As the outage affecting Joyent's online storage systems continues into its fourth day, the company has issued a more complete explanation of the issues.
A customer advisory yesterday by CEO David Young blamed a "massive bug" in the ZFS file system in OpenSolaris. It turns out that the issue was a known bug that has been identified and fixed since Solaris Nevada Build 60, which was published in Feb. 2007. A post at the OpenSolaris forum indicates that Joyent was running build 43, which was published in June 2006. Young addresses this in a customer update today:
It has been pointed out elsewhere that we were running an older version of the OpenSolaris operating system on this X4500. That is true. However, since this particular X4500 also housed two services (rather than just backups), we had been waiting to upgrade the X4500 in anticipation of some software updates that were/are in the pipeline for OpenSolaris itself. ... Unfortunately, OpenSolaris does not currently provide a straightforward upgrade process from build-to-build. If all the stars aligned, an upgrade takes about six hours. Realistically, we estimated we would have needed to schedule a multiday downtime given the historical uncertainties around importing zpools from older version of ZFS into newer versions of ZFS.
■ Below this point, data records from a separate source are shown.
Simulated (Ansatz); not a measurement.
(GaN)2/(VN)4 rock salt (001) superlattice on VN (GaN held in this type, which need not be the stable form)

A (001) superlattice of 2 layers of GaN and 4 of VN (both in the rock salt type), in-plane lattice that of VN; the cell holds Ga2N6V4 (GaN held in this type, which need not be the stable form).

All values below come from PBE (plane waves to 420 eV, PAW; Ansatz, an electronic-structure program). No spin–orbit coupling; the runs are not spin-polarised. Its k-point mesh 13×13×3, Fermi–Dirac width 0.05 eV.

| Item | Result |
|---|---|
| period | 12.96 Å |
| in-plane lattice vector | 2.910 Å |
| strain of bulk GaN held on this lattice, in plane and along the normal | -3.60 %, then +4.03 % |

Managing updates and system stability on live services is a complex task. But given that the bug was nearly a year old, some commenters at TechCrunch felt ZFS was being unfairly blamed for the outage.
In an interesting collision of downtime sagas, it turns out that one of Joyent's marquee clients for much of 2007 was Twitter, the fast-growing microblogging service that had already logged more than six days of downtime this year before yesterday's crash during Steve Jobs' MacWorld keynote. Twitter said last month that it was switching data centers and it's not clear whether it continue to use Joyent's Accelerators.